Tribunal concluded that on both these issues, namely with regard to the provisions for doubtful debts and air-conditioner expenses, the assessing officer had conducted a detailed enquiry and thereafter completed the assessment. Secondly, it was held that the PCIT had erred in invoking the revisional jurisdiction under Section 263 of the Act. The law on the subject is well settled, that if it is found, that the assessing officer has in fact conducted an enquiry, merely because the PCIT is of a different opinion, it would not justify action under Section 263 of the Act. The other issue with regard to the provident fund contribution, as mentioned, the assessment order was of the year 2017-18 and on the date, when the assessing officer completed the assessment, the law on the subject as laid down by the jurisdictional High Court, namely this Court is in the case of Commissioner of Income Tax Circle –1, Kolkata Vs. Vijay Shree Ltd. [2014] 43 taxmann.com 396 (Calcutta). Thus the assessing officer had followed the decision of this Court in the said case and had completed the assessment.

Thus the assessing officer having followed the decision of the Jurisdictional High Court which held the field, at the relevant point of time, the assessment cannot be held to be prejudicial to the interest of revenue.

FULL TEXT OF THE JUDGMENT/ORDER OF CALCUTTA HIGH COURT

The Court : – We have heard Mr. Prithu Dudhoria, learned Standing Counsel for the appellant and Mr. Pratyush Jhunjhunwala, learned Advocate appearing for the respondent/assessee. There is a delay of 64 days in filing the appeal.

We have perused the affidavit filed in support of the petition and we find sufficient cause has been shown for not preferring the appeal within the period of limitation. Accordingly, the application is allowed and the delay in filing the appeal is condoned.

This appeal is filed under Section 260A of the Income Tax Act, 1961 (the Act) is directed against the order dated July 19, 2022 passed by the Income Tax Appellate Tribunal, “B”Bench, Kolkata in ITA No. 520/Kol/2021 both relating to the Assessment Year 2017-2018.

The revenue has raised the following substantial questions of law for consideration :-

(a) WHETHER on the facts and in the circumstances of the case the Learned Income Tax Appellate Tribunal has erred in law in quashing the order  passed by the Pr. CIT-1 under Section 263 of the Income Tax Act, 1961 without considering the fact that the order passed by the Assessing Officer is erroneous and prejudicial to the interest of revenue ?

(b) WHETHER on the facts and in the circumstances of the case the Learned Income Tax Appellate Tribunal has erred in law in disposing the appeal without considering that air conditioner expenses its capital in nature and is not allowable as expenses ?

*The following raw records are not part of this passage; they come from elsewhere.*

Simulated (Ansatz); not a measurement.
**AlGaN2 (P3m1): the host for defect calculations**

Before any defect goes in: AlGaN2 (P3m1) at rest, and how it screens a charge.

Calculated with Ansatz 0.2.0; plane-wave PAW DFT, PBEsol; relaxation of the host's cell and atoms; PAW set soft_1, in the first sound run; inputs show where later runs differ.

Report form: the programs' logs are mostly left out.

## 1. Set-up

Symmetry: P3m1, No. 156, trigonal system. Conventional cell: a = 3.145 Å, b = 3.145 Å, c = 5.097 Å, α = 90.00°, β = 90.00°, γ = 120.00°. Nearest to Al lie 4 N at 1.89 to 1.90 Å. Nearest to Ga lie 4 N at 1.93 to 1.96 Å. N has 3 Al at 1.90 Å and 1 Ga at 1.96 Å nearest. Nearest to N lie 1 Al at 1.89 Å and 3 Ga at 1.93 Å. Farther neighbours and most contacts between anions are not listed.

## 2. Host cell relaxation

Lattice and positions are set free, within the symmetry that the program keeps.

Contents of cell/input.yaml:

(c) WHETHER on the facts and in the circumstances of the case the Learned Income Tax Appellate Tribunal has erred in law in disposing the case without considering that delay in payment of employees contribution to P.F. & other welfare funds under Section 36(1)(va) of the Income Tax Act, 1961 is not an allowable expense if the contribution deposited beyond the due date of next month in the light of the judgment of the Hon’ble Supreme Court in Civil Appeal No. 2833 of 2016 in the case of Chekmate Services P. Ltd. Vs.CIT ?

The first issue to be considered in the instant case is whether the Principal Commissioner of Income Tax was justified in invoking his jurisdiction under Section 263 of the Act. The assessment under Section 143(3) of the Act was completed by order dated 19.11.2019. The PCIT initiated proceedings under Section 263 of the Act stating that the provisions for doubtful debts amounting to Rs.1,05,24,671/- was not disallowed at the time of assessment since provision for expenses is not allowable under Section 37(1) of the Act. Secondly the PF contribution received from the employees was not deposited to concerned account in due date and the amount should have been added to the total income of the assessee under Section 36(1)(va) of the Act. Further an amount was debited to the profit and loss account under the head “Air Conditioner Expenses” which being capital in nature is not allowable expenses and are required to be added back to the total income of the assessee. Therefore, the PCIT was of the view that the assessment was erroneous in so far as it was prejudicial to the interest of revenue. The assessee submitted the reply to the show-cause notice on 23.9.2021. The PCIT rejected the explanation offered and confirmed the proposal in the show-cause notice, set aside the order of assessment and directed the assessing officer to pass a fresh assessment order after considering the issues mentioned in the order dated 8th November, 2021.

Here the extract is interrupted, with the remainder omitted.